WASHINGTON (AP) — Hillary Clinton's campaign Monday said that the Obama administration "owes it to the American people" to tell what it knows about Russian hacking of Clinton campaign emails and those of the Democratic National Committee as it attempted to sway last month's election.
Clinton campaign chairman John Podesta, whose emails were stolen and posted on the internet, said "never before in the history of our Republic have we seen such an effort to undermine the bedrock of our democracy."
Podesta said the campaign supports an effort by a handful of members of the Electoral College, including a Republican who says he won't vote for President-elect Donald Trump, to be briefed on U.S. intelligence on potential links between Trump's campaign and Russia.
Ten electors on Monday released an "open letter" to Director of National Intelligence James Clapper requesting information about ongoing investigations on ties between Trump and "Russian government interference in the election."

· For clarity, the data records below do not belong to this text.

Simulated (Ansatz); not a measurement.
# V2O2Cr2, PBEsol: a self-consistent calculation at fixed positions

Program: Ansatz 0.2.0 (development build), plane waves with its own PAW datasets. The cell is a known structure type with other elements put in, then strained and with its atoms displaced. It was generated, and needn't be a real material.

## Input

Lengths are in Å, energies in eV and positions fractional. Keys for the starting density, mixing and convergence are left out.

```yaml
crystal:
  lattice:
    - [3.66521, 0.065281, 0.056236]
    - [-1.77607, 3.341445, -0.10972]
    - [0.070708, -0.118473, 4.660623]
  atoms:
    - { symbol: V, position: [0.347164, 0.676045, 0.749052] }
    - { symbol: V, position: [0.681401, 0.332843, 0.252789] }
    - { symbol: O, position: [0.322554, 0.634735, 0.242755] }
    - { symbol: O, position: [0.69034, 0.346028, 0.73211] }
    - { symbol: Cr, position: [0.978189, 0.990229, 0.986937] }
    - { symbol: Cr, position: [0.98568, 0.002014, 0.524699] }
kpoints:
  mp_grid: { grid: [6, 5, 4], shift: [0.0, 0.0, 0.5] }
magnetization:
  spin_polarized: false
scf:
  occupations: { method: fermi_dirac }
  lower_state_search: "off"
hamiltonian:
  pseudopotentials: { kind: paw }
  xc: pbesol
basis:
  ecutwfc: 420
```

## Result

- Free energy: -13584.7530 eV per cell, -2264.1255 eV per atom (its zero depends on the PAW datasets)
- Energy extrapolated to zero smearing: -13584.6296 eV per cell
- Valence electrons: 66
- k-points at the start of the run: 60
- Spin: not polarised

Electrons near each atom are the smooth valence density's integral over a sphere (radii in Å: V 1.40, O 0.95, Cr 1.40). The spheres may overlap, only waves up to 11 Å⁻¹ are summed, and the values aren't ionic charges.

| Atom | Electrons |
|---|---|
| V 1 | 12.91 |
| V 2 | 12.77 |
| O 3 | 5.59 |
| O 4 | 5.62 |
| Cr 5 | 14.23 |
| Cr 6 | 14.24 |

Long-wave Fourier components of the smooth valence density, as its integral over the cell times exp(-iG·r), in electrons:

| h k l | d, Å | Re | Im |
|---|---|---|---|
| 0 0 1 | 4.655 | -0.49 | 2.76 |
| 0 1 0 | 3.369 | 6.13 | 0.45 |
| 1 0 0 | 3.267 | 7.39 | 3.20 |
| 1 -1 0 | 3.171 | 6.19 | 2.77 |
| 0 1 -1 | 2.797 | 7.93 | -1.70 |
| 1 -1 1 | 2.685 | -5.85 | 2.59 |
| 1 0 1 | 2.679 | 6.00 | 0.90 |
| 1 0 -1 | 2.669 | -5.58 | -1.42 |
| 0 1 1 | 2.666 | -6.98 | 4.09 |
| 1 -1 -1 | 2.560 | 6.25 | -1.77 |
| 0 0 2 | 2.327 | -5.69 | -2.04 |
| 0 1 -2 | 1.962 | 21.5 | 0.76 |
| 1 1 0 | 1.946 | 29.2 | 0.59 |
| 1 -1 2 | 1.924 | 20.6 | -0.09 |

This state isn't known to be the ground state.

Podesta agrees with Senate Intelligence Democrats who last week called for President Barack Obama to declassify and make public intelligence information on Russia's attempts to interfere in the election.
"The administration owes it to the American people to explain what it knows regarding the extent and manner of Russia's interference and this be done as soon as possible," Podesta said in a statement.
The letter from the electors, released on the social media site Medium, was written by Christine Pelosi, the daughter of top House Democrat Nancy Pelosi of California.
Minority Leader Pelosi, D-Calif., who receives super-secret intelligence as one of the top leaders of Congress, followed hours later with a call for an investigation by an independent commission.
"The U.S. intelligence community has determined that Russia interfered in U.S. elections," Pelosi said. "There must be no equivocation or ignoring the seriousness of the intelligence community's conclusion about Russia's actions."
None of the electors is likely to vote for Trump anyway. The votes are cast on Dec. 19.
Nine are Democrats and the sole Republican to sign the letter is Chris Suprun, a Texas paramedic who says he won't vote for Trump, citing a Federalist paper by Alexander Hamilton that says electors must determine that the president is qualified and independent from foreign influence.
Suprun attracted national attention with a New York Times column last week in which he said Trump is "someone who shows daily he is not qualified for the office."
The letter says the Founding Fathers envisioned the Electoral College as a deliberative body and not simply a rubber stamp to ratify the results.
"The Constitution envisions the Electoral College as a deliberative body that plays a critical role in our system of government — ensuring that the American people elect a president who is constitutionally qualified and fit to serve," the electors wrote.
Twenty-nine states and the District of Columbia have passed laws designed to bind members of the Electoral College so that they are not "faithless electors."